I know what you are thinking. You are thinking that this is going to be about how I met my husband or about guys I dated or how to find the perfect guy. Sorry to disappoint you. While those are all interesting and may come up at some point, that is not what I am writing about today.
Today, I am writing about how to find your superman. Again, you may be thinking, "Well, I am already married to this guy. What good will this do me?" And that would be the point. Did you ever wonder why Lois Lane never realized that Clark Kent was really Superman? Was Clark really that undesirable? Is it possible to be that blind? Maybe it is?
I used to dream elaborate dreams about what my life would be like when I got married. I had all kinds of hopes and fantasies about the romantic moments and happy memories, the secret codes we would use to talk to each other, the interests and talents we would share. We would be so perfect together. It was a wonderful life.

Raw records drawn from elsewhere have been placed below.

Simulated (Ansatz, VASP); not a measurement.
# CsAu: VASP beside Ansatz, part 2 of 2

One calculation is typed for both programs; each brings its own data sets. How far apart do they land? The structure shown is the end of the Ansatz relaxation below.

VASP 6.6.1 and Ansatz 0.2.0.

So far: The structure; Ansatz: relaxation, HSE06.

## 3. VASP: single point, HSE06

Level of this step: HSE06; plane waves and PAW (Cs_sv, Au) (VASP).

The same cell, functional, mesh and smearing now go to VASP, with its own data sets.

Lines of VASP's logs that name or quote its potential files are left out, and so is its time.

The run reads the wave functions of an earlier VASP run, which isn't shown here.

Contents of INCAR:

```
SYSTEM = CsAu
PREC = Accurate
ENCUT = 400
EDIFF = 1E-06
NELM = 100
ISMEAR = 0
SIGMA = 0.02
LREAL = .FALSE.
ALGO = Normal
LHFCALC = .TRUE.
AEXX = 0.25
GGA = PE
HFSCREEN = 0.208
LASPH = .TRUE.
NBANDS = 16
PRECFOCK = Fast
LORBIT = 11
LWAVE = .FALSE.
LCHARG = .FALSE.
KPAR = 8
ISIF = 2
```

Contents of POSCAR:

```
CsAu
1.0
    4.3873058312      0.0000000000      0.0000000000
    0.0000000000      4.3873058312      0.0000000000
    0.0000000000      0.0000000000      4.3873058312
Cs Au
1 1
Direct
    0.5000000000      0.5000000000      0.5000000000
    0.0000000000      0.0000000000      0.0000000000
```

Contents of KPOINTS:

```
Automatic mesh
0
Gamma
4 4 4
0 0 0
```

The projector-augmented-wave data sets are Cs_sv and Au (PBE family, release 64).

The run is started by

Then I actually got married.
I am not saying that to be cruel or critical about my husband. He is just... human. NOT a figment of my imagination but a living, breathing, thinking, feeling, moody, normal person. And, amazingly enough, I am just as normal as he is! I had thought I was prepared for the "real" side of life with a "real" person. I like to think of myself as an optimistic realist. But reality was not what I expected.
It hasn't been all bad. Not by a long shot. Our life together has just been...real. We have had arguments and differences of opinion. There are things each of us enjoys that the other finds mind-numbingly boring. We have had times when we struggled financially, spiritually, physically, emotionally. The military life doesn't make it any easier. I guess what I am trying to say is that after all the years of daydreaming and imagining the very best, the real thing was sort of...dull.
Again, I am not trying to be critical of my husband. He has many wonderful qualities. My point is that when you know someone REALLY well, it can be hard to have the right perspective.
I learned early on that I wasn't the only woman who feels this way on occasion. I remember when a friend of ours was called as a counselor in the Bishopric, his wife's reaction was "MY husband? Are you sure?!?!?" Of course, we all might have reacted that way in the same situation. At the same time, I thought her husband was perfect for the job.
This experience and a few others caused me to reflect about my perceptions of people in my life. I realized that if the Bishop asked me to do something or the Stake President gave me his opinion about how something should be done, I would take it seriously. I would not argue or say I would do it and then ignore what they told me. They are priesthood leaders. They have the authority from God to receive inspiration regarding those in their stewardship and they should be respected. I wondered how I would view my husband if he were in one of those positions as a priesthood leader? Wasn't he actually in one already?
I was always taught that the man presides over the home and acts as the priesthood leader of the family. I thought about my husband as the priesthood authority in our home. Did I have the same kind of respect for him as I did for the Bishop? How many times had he made a suggestion and I ignored it? Rolled my eyes? Ended up in an argument because I didn't like what he had to say?
I realized that too often I focused on my husband's weaknesses instead of his strengths. That wasn't fair to him and it wasn't doing our family any good. I can't say that I never notice his flaws or that I always focus on his strengths. I am not perfect either. But when I try to see him as I should, those flaws become trivial. I see through the disguise and find my superman.